Netflix's video streaming service suffered a dramatic slowdown in growth during its traditionally sluggish spring season, a drop-off coming as the company boosts its prices and girds for even stiffer competition.

The service picked up 2.7 million worldwide subscribers for the April-June period. That's far below Netflix's forecast of 5 million subscribers. The second-quarter letdown announced Wednesday comes after Netflix attracted nearly 10 million subscribers during the first three months of the year , more than any other quarter since the debut of its video streaming service 12 years ago.

The slowdown rattled investors already wondering how Netflix might fare against a new wave of competition coming this fall when both Walt Disney Co. and Apple plan to launch their own video streaming services.

After the second-quarter numbers came out, Netflix's stock plunged 12% in extending trading. If that sell-off is replicated in Thursday's regular trading session, it will be the largest decline in Netflix's stock price in three years and wipe out $18 billion in shareholder wealth.

Netflix ended June with 151.6 million worldwide subscribers, far more than a current crop of video streaming rivals that includes as Amazon and Hulu.

Signalling it expects to regain some momentum this summer, the company projected it will add 7 million subscribers from July through September. The optimism stems in part from the immense popularity of "Stranger Things," whose third season attracted record viewership after its July 4 release.

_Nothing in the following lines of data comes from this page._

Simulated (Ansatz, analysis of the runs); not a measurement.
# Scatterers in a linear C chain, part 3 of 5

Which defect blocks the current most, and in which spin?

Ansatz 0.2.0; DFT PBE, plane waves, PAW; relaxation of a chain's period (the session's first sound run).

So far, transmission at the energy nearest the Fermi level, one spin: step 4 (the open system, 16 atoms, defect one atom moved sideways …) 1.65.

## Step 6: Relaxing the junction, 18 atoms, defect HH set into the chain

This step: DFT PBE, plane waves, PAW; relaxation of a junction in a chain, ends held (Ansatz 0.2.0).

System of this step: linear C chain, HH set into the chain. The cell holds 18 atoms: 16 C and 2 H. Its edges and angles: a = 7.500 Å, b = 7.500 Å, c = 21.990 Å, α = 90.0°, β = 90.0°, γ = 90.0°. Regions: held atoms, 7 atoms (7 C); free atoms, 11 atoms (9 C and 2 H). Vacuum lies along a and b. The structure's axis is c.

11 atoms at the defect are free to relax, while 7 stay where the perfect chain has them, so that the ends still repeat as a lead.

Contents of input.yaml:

But the battle for viewers' attention and dollars is about to get much tougher. Besides the Disney and Apple, AT&T will also join the fray next year with HBO Max and NBC is expanding into video streaming, too.

"I think our position is excellent," Netflix CEO Reed Hastings said during a Wednesday webcast. "We're building amazing capacity for content. Our product has never been in better shape."

Netflix traced the second-quarter's slow subscriber growth primarily to a recent round of prices increase, including hikes of 13% to 18% in its biggest market, in the U.S. That pushed the price of its most popular U.S. plan to $13 per month, testing the bounds of how much some consumers are willing to pay for a service that started out at $8 per month for the same level of service. Disney is already planning to undercut Netflix by charging just $7 per month for its new service .

Some U.S. households decided Netflix is no longer worth it at the higher price, causing the company to end June with 120,000 fewer subscribers in the country than it had at the end of March. Hastings brushed off the disappointing second quarter as an aberration and predicted Netflix's subscriber growth this year will surpass the 28.6 million customers who were added last year.

But the increasingly crowded video streaming field has led to questions whether Netflix will be able to maintain the rapid rate of subscriber growth that has made its stock as one of Wall Street's premier performers during the past decade.

A $10,000 investment in Netflix at the end of 2009 would have been worth $460,000 at the end of Wednesday's regular trading session.

Netflix also needs more customers to help cover the costs of all the exclusive TV series and movies that it keeps adding to its line-up to stand out for the rest of the crowd. The Los Gatos, California, company so far has been borrowing heavily to finance a highly acclaimed slate of programming that garnered 117 Emmy nominations, second only to HBO's 137 nominations among all networks.

Selling ads would help Netflix bring in more revenue, but the company's management on Wednesday reiterated the service will continue to remain commercial free.